The phrase “to be away with the fairies”, which has its origins in Scots Gaelic, means to live in a dream world with your head in the clouds and your feet at a slight remove from the ground. Hanna Tuulikki’s startling and lyrical reimagining of this feeling is Air falbh leis na h-eòin | Away with the Birds, and it is all the more powerful for being grounded in the ecological rather than the fantastical. On show at the Baltic Centre for Contemporary Art, Gateshead, but with an interactive version also online, it is an immersive artwork that explores bird song and its harmonic simulation in Gaelic music. The centrepiece is a glorious, abundant original song cycle composed for ten female vocalists.
This 50-minute composition, constructed out of song fragments and Gaelic poetry, unfolds in five movements, each representing a particular place and its environment. The visual score is equally resonant, incorporating a playful aesthetic that seems drawn in part from concrete poetry, and also the loose but exacting stitching of embroidery and letter-writing.

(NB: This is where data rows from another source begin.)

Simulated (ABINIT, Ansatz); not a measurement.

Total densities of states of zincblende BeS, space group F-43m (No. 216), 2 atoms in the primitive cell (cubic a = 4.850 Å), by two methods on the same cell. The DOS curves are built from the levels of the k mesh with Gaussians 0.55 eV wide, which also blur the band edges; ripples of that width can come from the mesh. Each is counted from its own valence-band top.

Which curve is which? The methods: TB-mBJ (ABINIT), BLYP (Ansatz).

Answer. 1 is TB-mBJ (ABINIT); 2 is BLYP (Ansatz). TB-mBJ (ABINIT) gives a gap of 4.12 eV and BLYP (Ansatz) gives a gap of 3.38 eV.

What is perhaps most striking about Tuulikki’s piece is the sense of a multi-channel and directional exchange, moving through laments, enchantment, dances, hunts and more. It is radically local in its attention to the particularities of the Highlands and Islands of Scotland, and it is highly appropriate that the work was first performed on the Island of Canna in 2014. It’s almost as if through her rigorous environmental and cultural research, Tuulikki collaborates with the birds – which given contemporary thought around the post-human, is not such a fantastical idea after all.
Colin Herd
Away with the Birds runs until 24 September. For more information: www.balticmill.com
Credits:
1. Courtesy of Baltic.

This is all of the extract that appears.